Earlier this month, Stardust Project Manager Ken
Atkins reported that mission planners continue to
make impressive progress in piecing together the
spacecraft's flight system.
Set for launch in February 1999, Stardust will be
the first US mission dedicated solely to a comet
and the first robotic return of extraterrestrial
material from outside the orbit of the Moon. Its
primary goal is to collect comet dust and volatile
samples during a planned close encounter with
comet Wild-2 in January of 2004. Aboard the
spacecraft will be a microchip that carries the
name of thousands of planetary exploration
supporters -- including all Planetary Society
members as of November 1997. These names are now
posted on line on the Stardust web site
(http://stardust.jpl.nasa.gov/microchip/names.html).
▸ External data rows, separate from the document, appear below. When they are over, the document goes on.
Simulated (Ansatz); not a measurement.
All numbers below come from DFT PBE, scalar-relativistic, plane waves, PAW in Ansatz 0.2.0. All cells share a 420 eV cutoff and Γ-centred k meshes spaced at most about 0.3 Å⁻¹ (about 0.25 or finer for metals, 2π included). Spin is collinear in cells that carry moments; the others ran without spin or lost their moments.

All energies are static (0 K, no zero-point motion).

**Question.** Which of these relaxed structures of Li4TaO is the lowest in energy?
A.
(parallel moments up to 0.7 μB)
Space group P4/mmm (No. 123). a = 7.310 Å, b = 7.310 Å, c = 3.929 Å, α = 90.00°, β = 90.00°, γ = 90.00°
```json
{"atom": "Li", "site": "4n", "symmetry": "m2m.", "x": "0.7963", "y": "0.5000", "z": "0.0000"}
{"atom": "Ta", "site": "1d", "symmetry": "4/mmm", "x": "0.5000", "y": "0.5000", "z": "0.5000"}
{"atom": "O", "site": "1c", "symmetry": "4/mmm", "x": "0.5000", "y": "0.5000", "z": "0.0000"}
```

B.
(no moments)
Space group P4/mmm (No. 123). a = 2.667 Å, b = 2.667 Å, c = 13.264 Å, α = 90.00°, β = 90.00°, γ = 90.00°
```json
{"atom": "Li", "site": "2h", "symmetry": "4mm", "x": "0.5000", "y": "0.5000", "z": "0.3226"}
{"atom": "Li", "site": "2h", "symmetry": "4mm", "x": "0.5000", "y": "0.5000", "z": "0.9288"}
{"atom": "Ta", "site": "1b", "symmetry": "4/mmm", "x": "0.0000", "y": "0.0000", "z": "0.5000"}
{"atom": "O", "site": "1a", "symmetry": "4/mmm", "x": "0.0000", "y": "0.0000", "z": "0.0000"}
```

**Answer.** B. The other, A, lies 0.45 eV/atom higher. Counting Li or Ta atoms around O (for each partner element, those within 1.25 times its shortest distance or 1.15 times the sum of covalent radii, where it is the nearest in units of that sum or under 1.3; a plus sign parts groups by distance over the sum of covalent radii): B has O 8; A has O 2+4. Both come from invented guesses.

The Stardust spacecraft will also bring back
samples of interstellar dust, including the
recently discovered dust streaming into the solar
system from the direction of Sagittarius. These
materials consist of ancient pre-solar
interstellar grains and nebular condensates
including remnants left over from the formation of
the solar system. Their analysis is expected to
yield important insights into the evolution of the
Sun and planets and possibly into the origin of
life itself.
Preparing Stardust for Flight
Earlier this month, the team from Germany's Max
Planck Institute delivered the flight cometary and
interstellar dust analyzer (CIDA). Mission
engineers completed setting up the analyzer and
checking it out, testing the instrument's ability
to transmit examples of the kind of data it will
collect in flight.
The navigation camera team also made some
important progress as they completed testing and
calibrating the camera at the Jet Propulsion
Laboratory in preparation for delivery to Lockheed
Martin Astronautics in Denver, Colorado. This
camera will be used to provide pictures to the
navigators as they make the final course
corrections for the cometary flythrough. It will
also be the instrument for taking the
"up-close-and-personal" images of Comet Wild 2 as
the spacecraft cruises some 150 miles (about 240
kilometers) above the now-unknown surface of the
comet's nucleus.
The team at Lockheed Martin Astronautics also
completed some deployment testing on the
spacecraft's solar array. These tests demonstrated
how Stardust will "spread its wings" following
launch and separation from the launch rocket.
Finally, engineers reviewed a test unit of the
aerogel collector in preparation for using it to
test how we will keep it extremely clean during
its installation and launch. It is partially
loaded with examples of flight-quality aerogel.